Bruce Haring, in his article “Datamining: Spam or Future of Music Business” appearing in Inside.com states that “Bands are beginning to embrace the data-collection method…” and then poses the question, “…will some fans be put off by the tactic?” Disappointingly, he fails to answer the question of fan response to datamining (DM) in the article and instead gives many examples of why it is a huge element of the future of the music industry marketing, and at present is grossly underutilized.
Hootie & the Blowfish is a band that effectively uses DM. They recognized early on the value of building a database of their fan’s shopping preferences. Fan data had formerly been used to sell the band’s merchandise and promote the band’s upcoming events, is now shared with promotional partners, like Budweiser, enabling them to cross sell their products with those of the band. Now the broader consumer habits of the fans can be targeted, and the band can collect some extra money.“Does it makes sense?” Haring asks…Apparently yes, because it generates profit, big profit.
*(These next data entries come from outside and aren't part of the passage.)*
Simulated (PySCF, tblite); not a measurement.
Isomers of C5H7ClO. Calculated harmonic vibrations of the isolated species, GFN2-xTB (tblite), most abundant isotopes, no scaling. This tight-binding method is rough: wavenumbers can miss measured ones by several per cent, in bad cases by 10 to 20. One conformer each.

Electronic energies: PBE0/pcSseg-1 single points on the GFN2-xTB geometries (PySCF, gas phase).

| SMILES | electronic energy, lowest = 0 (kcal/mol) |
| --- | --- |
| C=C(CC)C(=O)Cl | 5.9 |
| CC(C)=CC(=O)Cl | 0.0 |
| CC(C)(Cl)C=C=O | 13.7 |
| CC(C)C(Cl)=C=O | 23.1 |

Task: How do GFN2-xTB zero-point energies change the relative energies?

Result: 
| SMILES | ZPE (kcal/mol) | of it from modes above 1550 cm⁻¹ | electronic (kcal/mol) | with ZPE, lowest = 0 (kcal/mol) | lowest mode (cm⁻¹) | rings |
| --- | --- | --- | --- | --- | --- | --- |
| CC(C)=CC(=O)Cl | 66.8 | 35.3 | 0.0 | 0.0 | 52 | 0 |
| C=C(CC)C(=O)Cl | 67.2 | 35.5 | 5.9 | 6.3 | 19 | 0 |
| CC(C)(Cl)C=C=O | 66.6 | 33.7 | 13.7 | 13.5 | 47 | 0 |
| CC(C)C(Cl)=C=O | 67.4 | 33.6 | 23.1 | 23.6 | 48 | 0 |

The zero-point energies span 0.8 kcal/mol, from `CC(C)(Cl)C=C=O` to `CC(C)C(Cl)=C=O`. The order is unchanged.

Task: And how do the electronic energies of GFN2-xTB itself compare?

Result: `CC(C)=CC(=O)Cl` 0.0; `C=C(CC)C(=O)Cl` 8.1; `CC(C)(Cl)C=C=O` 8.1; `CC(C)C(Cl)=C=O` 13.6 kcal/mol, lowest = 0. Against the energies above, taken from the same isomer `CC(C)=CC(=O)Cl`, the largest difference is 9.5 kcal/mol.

Sting netted some 30 million in promotion from a deal with Jaguar.Existing databases are underutilized because only now is the marketing potential of them realized, and the tools to ‘mine’ the existing databases is scarce. Thankfully, firms are emerging that can analyze and organize the data into marketing friendly reports or sell the software to do it.Fans will know the fruits of DM by emails notifying things for sale, more focused marketing campaigns and greater access to artists based on demand.No fans were interviewed in the writing of the article.